Dissociation is the withdrawal of a member from an LLC. It can be either voluntary or involuntary. The operating agreement can vary or eliminate the manner in which a member can dissociate. See generally, Iowa Code 489.110 (2009). What the operating agreement cannot do is eliminate the power of a member to dissociate, rightfully or wrongfully. Iowa Code 489.601(1)(2009).

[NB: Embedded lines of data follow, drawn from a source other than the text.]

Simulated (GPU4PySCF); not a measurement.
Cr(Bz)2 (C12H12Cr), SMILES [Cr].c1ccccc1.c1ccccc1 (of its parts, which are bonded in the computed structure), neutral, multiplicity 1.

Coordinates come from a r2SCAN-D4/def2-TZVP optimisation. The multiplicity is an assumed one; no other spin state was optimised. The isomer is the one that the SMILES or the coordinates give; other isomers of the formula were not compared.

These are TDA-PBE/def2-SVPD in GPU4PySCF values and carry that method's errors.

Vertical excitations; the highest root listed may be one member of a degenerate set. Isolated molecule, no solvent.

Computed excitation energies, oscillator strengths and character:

The Act lists 14 events that trigger dissociation of a person as a member of the LLC. See 489.602(2009). Rather than repeat the law, in summary, a person is dissociated from the LLC (1) by express will to withdraw, (2) an event stated in the operating agreement occurs, (3) the person is expelled pursuant to the terms of the operating agreement, (4) the person is expelled by the unanimous consent of the other members because (a) the LLC cannot lawfully carry on its business with the person as a member or (b) the person transferred all of the person's transferable interest (other than for security purposes or due to a charging order), or (c) the person is a dissolved corporation, LLC or partnership, (5) the status of the person materially changes or its transferable interest is distributed. Please see 489.602 for the complete, complex list.
A member's dissociation is wrongful if (1) it is in breach of an express provision of the operating agreement or (2) it occurs prior to termination of the LLC and is due to withdrawal by express will, expulsion by judicial order, the member in a member-manager LLC becomes a debtor in bankruptcy or willful dissolution or termination of the member other than a trust or estate.
When a person is dissociated as a member the person no longer has the right to participate in management of the LLC, if the LLC is member-manager the person's fiduciary duties as a member end going forward, and, with a couple of exceptions, the person becomes a transferee.
As will be seen in a future post, transferees who do not become members have few rights other than to receive distributions. They have no role in the management of the LLC, no right to information under 489.410, and no right to bring a derivative action. One right granted to transferees in the Iowa Act not found in the RULLCA is the right of a transferee to seek judicial dissolution if the managers or those members in control of the LLC have acted illegally, fraudulently or oppressively. See Iowa Code 489.701(1).
To avoid being a mere transferee, it might behoove a transferee who does not expect to become a member to have the transferring member keep 1% of the transferable interest and then exercise its governance rights in a manner that protects the transferee.
The Iowa Act diverges from the RULLCA by adding 489.604. This section permits dissociation by a member (if the operating agreement does not cover the topic or waive applicability of 489.604) if an amendment to the certificate of organization or operating agreement adversely affects the member's transferable interest any of six ways described in 489.604 (e.g. alters or abolishes right to distributions, right to vote, etc.)